Saturday started out like any recent weekend mornings, wake up to the glorious sound of the baby crying for milk and the toddler demanding to “eat now,” before we can even wipe the sleep off our faces. We determined in that very moment that it would be a “great idea” to drive to New York for the day to visit the New York Auto International Auto Show. We are trying to determine which new ride might actually fit: two car seats, a double stroller, a diaper bag, the bag with all the extra stuff kids need/want/cry for/cry without, and potential additional passengers. So we rushed to get up, get dressed, feed the kids, change the kids, change the kids again, pack, and two hours later we were on the road.
The drive was nice. J was in the back crying because he wanted to watch his cartoons on the iPad, but was not allowed because he gets car sick. So an hour into the ride he was finally asleep and so was baby K. I finally had a minute to myself to work on my “About Me,” for my blog design. Thinking back I know now that this was just another one of my foretelling episodes I clearly chose to ignore. It happens all the time to me. Sometimes moments strike me as strange, other times thoughts run through my head about whats to come, in other instances I clearly see what will occur and I do what I must with the information. Recently though, it is hard to decipher those “ah-ha” moments into usable information because the kids have me every which way and backwards. So I clearly missed yesterday’s message.
I began my about me with the following, “A 30-something-year-old, Type A, go-getter meets motherhood, then BAM nothing goes as planned.” The word bam was written in all caps and I still missed the sign. I do not believe that I have written “Bam” in any shape or form since elementary school. Still I wrote it plain and simple and followed it with the closer about life never following my plans. I closed my laptop and proceeded to enjoy the remainder of our drive to the city as I snapped videos of the crazy rainy weather, the big rig that was weaving through traffic and I happened to call the highway patrol about, the New Yorkers that jaywalk and curse at drivers as they are nearly hit, the NYC construction workers that yelled at us for following the directions of their guy with the “slow” sign and me yelling back in my best cursed-filled reply, the fact that parking for two hours cost us $52 plus tip, and finally that there was a line 3-blocks deep (35 minutes) just to enter the convention center for the auto show. But it was an adventure I enjoyed with kids and husband in tow.
As this was our second trip to the city, I was a bit more savvy about how to best travel with the two kids. We only took one of two stroller seats and the baby carrier so as to avoid the angry and pitty-filled looks from city dwellers alike that we would even consider leaving the house with two kids. I guess it is more appealing to strangers to be hit in the back of the legs at stop walks by a single seat stroller as opposed to my standard little’s inline limo-stroller. Of course, J refused to stand on the stroller scooter and insisted he sit in K’s seat. So we carried K the entire time we walked around the city until J decided he wanted to lay in the stroller basket. Yes, J made himself more than comfortable in the basket of the stroller seat while we walked about the city. By this point K was fast asleep so I carried her through an achy back until she woke up, at which time J was ready to sit down in her seat again. So I carried her some more.

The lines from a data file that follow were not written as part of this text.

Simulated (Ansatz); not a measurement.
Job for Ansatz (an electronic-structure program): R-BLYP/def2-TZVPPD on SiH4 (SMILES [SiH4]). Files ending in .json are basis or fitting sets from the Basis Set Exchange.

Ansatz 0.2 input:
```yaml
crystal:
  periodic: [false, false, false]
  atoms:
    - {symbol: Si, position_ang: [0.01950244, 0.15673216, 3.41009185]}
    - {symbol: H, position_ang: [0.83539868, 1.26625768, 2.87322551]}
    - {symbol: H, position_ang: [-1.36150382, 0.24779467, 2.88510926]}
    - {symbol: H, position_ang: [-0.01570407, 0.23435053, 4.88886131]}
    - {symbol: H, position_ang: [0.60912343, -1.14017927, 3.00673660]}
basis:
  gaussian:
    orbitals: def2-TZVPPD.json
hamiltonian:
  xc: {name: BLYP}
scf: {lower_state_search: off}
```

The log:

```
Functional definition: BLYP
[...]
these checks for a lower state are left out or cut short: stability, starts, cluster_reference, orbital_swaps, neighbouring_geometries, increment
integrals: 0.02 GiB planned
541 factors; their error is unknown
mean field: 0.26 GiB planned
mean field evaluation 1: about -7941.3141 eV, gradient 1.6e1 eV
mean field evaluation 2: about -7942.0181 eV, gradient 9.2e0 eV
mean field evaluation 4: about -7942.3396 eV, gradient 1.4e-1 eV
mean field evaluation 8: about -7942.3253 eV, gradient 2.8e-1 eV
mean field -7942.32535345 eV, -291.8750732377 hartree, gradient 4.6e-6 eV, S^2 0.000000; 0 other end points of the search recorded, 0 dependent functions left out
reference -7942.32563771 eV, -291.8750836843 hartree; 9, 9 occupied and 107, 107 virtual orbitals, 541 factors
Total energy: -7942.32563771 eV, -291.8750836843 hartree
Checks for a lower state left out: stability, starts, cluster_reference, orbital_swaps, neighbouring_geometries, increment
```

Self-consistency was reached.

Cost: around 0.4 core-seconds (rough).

After two hours of analyzing cars (serious business between the husband and I) we were exhausted and ready to head back home. During our initial drive back to our little quiet island, we drove through some pretty nasty weather. I was white knuckling and cursing the weather and my husband the entire time. We had planned for some rain during our drive but nothing compared to the storm we rode through for two hours. When the weather finally calmed down my husband decided it was best to stop for food and to fill up the tank. Mostly I think he wanted to keep me distracted during the remainder of the drive with food. It probably would have worked if things had gone as he had planned.
When we pulled into the gas station the smell of spilled gas filled the pumping area. The husband and I did not think much of this and he proceeded to try to fill the tank. With the door open I searched the bags of food for ketchup until the manager of the station came out and shouted to all the customer, “We are out of gas.” I thought that was a bit strange but figured they sold out over the weekend and we would just find another station. As the husband sat back into the truck and asked for the keys to start the ignition, he closed his door then BOOM. Our truck was rocked by an explosion of white substance that surrounded the entire station. It was impossible to see anything and I screamed and continued to scream until I saw the look of fear in J’s eyes. I stopped myself and yelled at the husband to drive as quickly as he could away from the pump. I believed that we were being sprayed with gasoline and that the station or the pump was going to explode. The reality was, the manager of the station had without warning, activated an emergency extinguishing powder that is intended to put out fires, not gas leaks. Thankfully we were alright, only a bit shaken which is more than we can say for some of the other customers who happen to be outside their vehicles when the powder was released.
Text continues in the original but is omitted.